But finding control-hijacking URLs is not easy. Firstly, we can’t get the firmware source code - this is a problem for all binary analysis method. Secondly, firmware is run on the device, and deploying device for each firmware will undoubtedly cost a lot. Andrei Costin [1] simulate the firmware’s web interface, perform static and dynamic analysis on it. But this analysis is dependent on the existing static (RIPS) or dynamic (metesploit or exp from exploit database) analysis tools, and as the manufacturer’s security consciousness improves, these vulnerabilities can be easily found by manufacturers themselves and fix, and thus the number of them has greatly reduced. Also some of the vulnerabilities they found require web login credentials (such as cookies) to be triggered, thus these vulnerability do not pose an effective threat to devices in the real world. In addition, they need to use a real Linux kernel to simulate the firmware, which is not efficient enough.

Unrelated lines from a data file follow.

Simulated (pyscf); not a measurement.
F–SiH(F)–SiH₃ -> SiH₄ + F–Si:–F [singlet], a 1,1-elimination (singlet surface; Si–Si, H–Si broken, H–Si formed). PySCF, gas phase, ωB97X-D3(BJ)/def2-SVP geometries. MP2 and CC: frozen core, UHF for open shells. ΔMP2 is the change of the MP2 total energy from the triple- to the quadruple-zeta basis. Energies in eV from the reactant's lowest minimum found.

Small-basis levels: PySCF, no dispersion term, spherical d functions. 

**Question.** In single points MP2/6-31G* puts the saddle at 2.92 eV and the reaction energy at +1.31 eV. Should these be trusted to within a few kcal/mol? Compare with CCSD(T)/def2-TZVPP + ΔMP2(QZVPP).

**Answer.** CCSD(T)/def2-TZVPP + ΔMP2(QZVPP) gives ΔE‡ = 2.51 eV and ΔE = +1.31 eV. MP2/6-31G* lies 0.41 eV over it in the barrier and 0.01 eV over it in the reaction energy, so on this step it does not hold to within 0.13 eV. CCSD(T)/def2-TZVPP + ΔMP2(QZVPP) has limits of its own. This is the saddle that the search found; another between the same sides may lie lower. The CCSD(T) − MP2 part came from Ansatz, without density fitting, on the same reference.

Static vulnerability detection method, such as Yan Shoshitaishvili’s Firmliace, can detect logic flaw (such as back door) effectively, but for the memory corruption and command injection vulnerabilities static detection is not effective enough. However, to perform dynamic firmware testing, one needs to spend a lot on buying equipments or need to get firmware simulated. In fact, the present automated simulation technique works for only a part of the firmware and as we said before, the test result is often not ideal.

In light of these challenges, we purpose a novel firmware vulnerabilities detecting and exploiting tools - DAEWC. It can automatically extract the firmware and look for web server binary. In the firmware binary, through specific strategy it can locate the credential authentication code in the program and use symbol execution technique to identify URLs accessible by unauthorized users, then use a lightweight dynamic data tracker system to detect potential memory corruption and arbitrary command execution vulnerabilities. In addition, this framework can also detect URLs that can open undesired backdoor services (such as Telnet, SSH), which also do not require credentials.

We tested the DAEWC model on four different routers and found at least one control-hijacking URLs on each of them. These routers have different web services, and their architecture includes ARM and MIPS. Experimental results show that DAEWC is effective and accurate to automatically detect vulnerabilities and generate exploit (exp).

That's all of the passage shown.